I know I sure wish I had one. They are awesome for heating and cooking esp in the winter months. Summer is a different story. I remember my mom and grandmother having to cook on a wood stove in the summer months. It got pretty hot in our house. esp at canning time. I had an aunt that moved her stove outside in the summer months. Made sense.

Mary
 
I lived in a house for a few years with a wood cook stove. In the winter, it was my close friend. It took a season for me to finally learn how to cook well on it, but once I had it down, I loved it.

You aunt was a wise woman. Many places in this country had summer kitchens... outdoors.
 
I grill.

I've grilled since I can remember. I grill just about everything except salad and dessert. Grilled spiked fruit jello just doesn't work right. Although grilled romaine lettuce in a caesar salad is delicious. I don't grill beverages since I discovered the dangers of 151 rum. But I did grill a 'fortified' wine spiced 'grog' after snowshoeing one time. I can't remember how it turned out.

I grill over wood coals. Real hard wood is the best. My favorites are apple, cherry, hickory and mesquite. No 'filler' filled charcoal briquettes, artificial wax wood chip logs or such. Just premium hardwood. It's wonderful and you just cannot get the same flavor from one of those city gas grills either.

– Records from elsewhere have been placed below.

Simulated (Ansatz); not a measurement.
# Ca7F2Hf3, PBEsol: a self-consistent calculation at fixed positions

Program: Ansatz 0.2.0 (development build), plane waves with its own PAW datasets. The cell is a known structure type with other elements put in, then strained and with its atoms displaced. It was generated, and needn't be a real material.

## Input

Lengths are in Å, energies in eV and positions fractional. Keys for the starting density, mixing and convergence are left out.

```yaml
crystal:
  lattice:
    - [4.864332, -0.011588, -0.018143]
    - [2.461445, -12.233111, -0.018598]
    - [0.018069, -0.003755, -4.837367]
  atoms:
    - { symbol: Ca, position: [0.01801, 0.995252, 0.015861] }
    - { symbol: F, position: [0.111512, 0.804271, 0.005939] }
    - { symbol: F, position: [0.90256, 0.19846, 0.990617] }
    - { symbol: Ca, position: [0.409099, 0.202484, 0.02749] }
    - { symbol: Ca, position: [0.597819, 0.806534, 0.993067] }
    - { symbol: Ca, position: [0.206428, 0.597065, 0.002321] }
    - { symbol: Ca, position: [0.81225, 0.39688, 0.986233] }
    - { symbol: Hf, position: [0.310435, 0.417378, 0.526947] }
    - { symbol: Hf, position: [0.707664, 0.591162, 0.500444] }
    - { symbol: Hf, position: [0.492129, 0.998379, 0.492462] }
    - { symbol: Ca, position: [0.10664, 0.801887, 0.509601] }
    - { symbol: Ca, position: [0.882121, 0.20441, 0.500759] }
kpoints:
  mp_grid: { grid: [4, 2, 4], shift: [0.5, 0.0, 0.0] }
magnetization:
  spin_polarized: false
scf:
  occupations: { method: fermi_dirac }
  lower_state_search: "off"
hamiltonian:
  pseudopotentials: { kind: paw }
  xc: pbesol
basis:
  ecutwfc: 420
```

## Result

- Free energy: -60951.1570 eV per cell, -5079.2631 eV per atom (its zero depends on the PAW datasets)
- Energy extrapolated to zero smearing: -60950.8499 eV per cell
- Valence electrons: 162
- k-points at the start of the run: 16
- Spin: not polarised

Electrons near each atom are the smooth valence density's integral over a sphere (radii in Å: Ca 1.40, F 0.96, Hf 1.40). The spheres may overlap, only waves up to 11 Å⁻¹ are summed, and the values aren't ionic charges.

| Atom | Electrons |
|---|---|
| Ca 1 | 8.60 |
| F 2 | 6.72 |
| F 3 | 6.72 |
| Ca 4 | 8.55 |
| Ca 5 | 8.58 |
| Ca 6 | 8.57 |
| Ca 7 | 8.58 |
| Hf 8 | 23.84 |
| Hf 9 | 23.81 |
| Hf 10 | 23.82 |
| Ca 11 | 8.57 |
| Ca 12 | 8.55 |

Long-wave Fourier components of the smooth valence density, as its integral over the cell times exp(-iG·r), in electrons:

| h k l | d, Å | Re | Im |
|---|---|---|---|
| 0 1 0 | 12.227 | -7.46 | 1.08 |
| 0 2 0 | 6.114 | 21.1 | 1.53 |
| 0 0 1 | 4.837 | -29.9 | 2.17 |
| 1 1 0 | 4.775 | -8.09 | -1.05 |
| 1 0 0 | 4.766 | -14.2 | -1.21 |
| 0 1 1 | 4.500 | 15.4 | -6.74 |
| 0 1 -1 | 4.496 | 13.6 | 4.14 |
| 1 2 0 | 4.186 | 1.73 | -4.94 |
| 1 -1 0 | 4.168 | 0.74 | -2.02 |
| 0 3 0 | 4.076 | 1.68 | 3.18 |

I grill inside and out. Inside all winter in my bake oven on top over the firebox of my TempCast. It makes a simple pizza into something very special. Outside grilling is for those hot, dog days of summer (yep, ther comin') when doing the same inside would heat the house too much. Outside I use the Big Green Egg. It's ceramic and has survived all weather grilling over 15 years now. It'll probably last longer than me.

I grill hot and fast and I grill slow and smokey. Hot and fast for searing in juices so well the thing actually squirts you when you cut into it. And that's a trade mark of a meal at my house. Guests have actually brought goggles to dinner a few times. Slow and smokey is for ribs, a big 'ole bird or a pork loin that I've 'rubbed'. It turns out so sweet and tender it makes you want to cry.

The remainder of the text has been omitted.